And yet, and yet, there IS something about autumn. There IS something about this melancholy autumn of battering rain and driven winds. It IS still autumn, even though we act like it is winter and close the hatches and bolt the doors and curl up beside the stove. Autumn’s magic is still there. There are hints and whispers of it on the wind, glimpses in the play of light among the storm-tossed oaks and the flattened and broken reeds. There is still enough there to remind me that autumn is here.
The autumn of John Betjeman’s ‘Autumn 1964’
[READING]
The mention in the first line about apples rings home fond memories of the autumns of my boyhood. Visiting my grandmother, Chick, in her bungalow in Long Itchington; funnily enough – not far from here! Back in those days, it seemed to be a far and distant foreign country. We’d leave early and follow the A41 all the way to Banbury and then swing out northwards to where they spoke differently and said ‘baath’ instead or bath and grass instead of grass – and called people ‘me dook’. It was nothing like us ‘Ertfordshire ‘edge’ogs who dropped our ‘hs’ and forgot to use our ‘ts’. Grampie and Chick’s village did seem to me to be a different world completely. Although the bungalow seemed modern (post-war), village seemed to be a remote outpost from the past, with its pond and its church seated on a small island of a hill at its heart. And each evening a local farmer would drive his cattle down to the farm at the lane for milking, past the neat little row of bungalows. And Grandpie would say, “we’ll have to wait until the cows come home.” And the grown-ups would groan and Chick would say ‘Oh, Fred, that is awful!’ And Wendy and I would wait at the window hoping that one of the cows would break free and plod up the small lawn and nibble the roses on the trellis as they had done once before.

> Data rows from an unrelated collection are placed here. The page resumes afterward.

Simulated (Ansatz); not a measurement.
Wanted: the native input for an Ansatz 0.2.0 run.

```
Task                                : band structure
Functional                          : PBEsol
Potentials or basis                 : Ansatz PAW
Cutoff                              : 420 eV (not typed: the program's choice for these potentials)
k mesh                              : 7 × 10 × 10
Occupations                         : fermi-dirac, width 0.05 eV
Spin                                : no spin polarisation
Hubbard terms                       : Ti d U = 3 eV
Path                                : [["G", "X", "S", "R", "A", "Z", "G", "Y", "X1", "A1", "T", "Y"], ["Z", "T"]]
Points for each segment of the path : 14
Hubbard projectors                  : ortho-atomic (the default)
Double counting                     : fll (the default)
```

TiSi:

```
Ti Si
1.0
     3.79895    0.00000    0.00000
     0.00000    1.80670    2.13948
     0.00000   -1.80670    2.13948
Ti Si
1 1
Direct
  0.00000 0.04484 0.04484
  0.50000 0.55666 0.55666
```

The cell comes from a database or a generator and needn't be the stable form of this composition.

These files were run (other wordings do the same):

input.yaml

At the back was a large garden with neatly edged lawns and which was divided into two by a thick hedge, beyond which lay a cluster of apple trees. The orchard. Beyond that was a large compost heap that smouldered and smoked. The two halves were connected by a grass path and a wooden arch – through which you could view the couple of thatched houses beside the main road. In one of which, it was said, Queen Elizabeth 1 had slept as she passed through. I have no idea of the truth of that claim, but it impressed me. It somehow connected me to the long-gone past. In history, at school, whenever Elizabeth 1 was mentioned, I felt some sort of personal attachment or affinity with her. After all, I knew the place where she had once spent the night. And hadn’t we both seen the village pond, heard the village bells? Perhaps she had even smelt the smoke from Grandpie’s bonfire on the compost and waited for the cows to come passed. She was almost one of the family.
After Grandpie had died, the garden became too much for Chick and so we would regularly come up and cut the grass and keep it in order. In autumn that meant that the apples needed to be picked. Green and red, story-book eaters – crisp and fresh. Cookers with rubbery skins, huge monsters of apples that made your mouth turn inside out (but I loved it!) and which you needed two hands to hold them, and Mum and Chick would say would make an entire apple crumble on its own.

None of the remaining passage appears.